Superintendent, chairman want to extend SPLOST in 2015

mrice@ledger-enquirer.comApril 10, 2014 

The Muscogee County School District administration building is at 2960 Macon Road.

MIKE HASKEY — mhaskey@ledger-enquirer.com Buy Photo

The Muscogee County School District has only eight months left on the current five-year 1 percent sales tax it has used for school construction, renovation and other capital projects.

So when the school board gathered Thursday evening for a called meeting to go into closed session and discuss whether to buy an undisclosed property, it was a good time to ask the superintendent and board chairman whether they want a referendum to approve another Special Purpose Local Option Sales Tax.

Answer: Yes.

When? Probably in May 2015.

Superintendent David Lewis and board chairman Rob Varner emphasized they haven't extensively discussed the issue, but they agreed such a funding mechanism has become a necessity, especially in a county where the school board hasn't raised property taxes for 17 straight years.

"To do neither means you shut down all capital improvements, which I think is a mistake," Varner said. "They're going to have to happen. It's just a matter of how you make them happen. … We can do bonds, but guess what? You still have to pay them back. So a SPLOST is the least distasteful way of asking the public to spend the money to improve the school district."

Lewis said it's too early to specify which projects another SPLOST would fund.

"First of all, we're looking at the age of the facilities we have now," he said. "We are assessing that."

The average age of the district's school buildings is 43 years.

Regardless of the project list, Lewis is certain he wouldn't want the referendum to be on Election Day in November.

"It's about timing," he said.

Asked to explain further, Lewis said, "We aren't finishing our collection of revenue until December, and as much as I would like to have that in place, we just need to talk more about it. From my study of the issue, and I'm still learning, but … I think it would be more advantageous at a later date, to see how everything plays out."

Asked when he would like such a referendum to be conducted, he said, "Probably the following May."

So the superintendent acknowledged he would be willing to have a gap in tax revenue to have a better chance of the referendum passing after his reorganization of the administration and the budget cuts of an estimated $10 million to $11 million for next fiscal year, which starts July 1.
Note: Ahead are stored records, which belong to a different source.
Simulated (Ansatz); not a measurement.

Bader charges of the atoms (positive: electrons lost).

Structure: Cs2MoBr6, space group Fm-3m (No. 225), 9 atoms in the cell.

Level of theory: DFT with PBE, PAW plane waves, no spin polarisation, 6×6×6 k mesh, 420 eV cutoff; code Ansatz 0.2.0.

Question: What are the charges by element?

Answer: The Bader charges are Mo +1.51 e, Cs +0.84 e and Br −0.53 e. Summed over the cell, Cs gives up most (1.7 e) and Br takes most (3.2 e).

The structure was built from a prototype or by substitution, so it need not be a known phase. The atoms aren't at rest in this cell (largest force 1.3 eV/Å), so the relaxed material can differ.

Varner was asked whether he agrees with Lewis' strategy to let the SPLOST expire in favor of more time to plan and campaign for a referendum.

"We would have to hear what the superintendent's recommendation is," Varner said. "Assuming it would be a reasonable recommendation, I assume the board would go along with it."

The school board is 3-for-3 on convincing voters to approve its SPLOST referendums:

• In 1997, 79 percent of the voters passed the SPLOST to fund projects totaling $188 million, including a new high school (Northside), new air conditioners and maintenance for school buildings. But a struggling economy meant the district collected only $140 million in that five-year period. And that meant two new schools (North Columbus Elementary and Veterans Memorial Middle) were deferred until the SPLOST passed in 2003.

• In 2003, in the wake of those broken promises, the referendum for $148 million in projects barely passed - by 280 votes (11,538 to 11,258). Among the projects were a new Rigdon Road Elementary School, a new school (Eagle Ridge Academy) and a new Mildred L. Terry Public Library. Money also was set aside for a new headquarters building, which became controversial when the project expanded from the original $12.6 million to about $30 million, and about $1 million in seed money for an arts academy, which still is in the planning stages.

• In 2009, voters approved the current SPLOST by 57 percent (8,116) to 43 percent (6,065) to fund a $223,155,784 list of projects, including a new Carver High School, a new middle school (Aaron Cohn) and the Dorothy Height Elementary under construction. But the sluggish recovery from the Great Recession has produced a shortfall expected to be as much as $40 million. As a result, in November 2012, the board approved interim superintendent John Phillips' recommendation to eliminate $17,756,250 worth of SPLOST projects and to defer $19,568,977 more.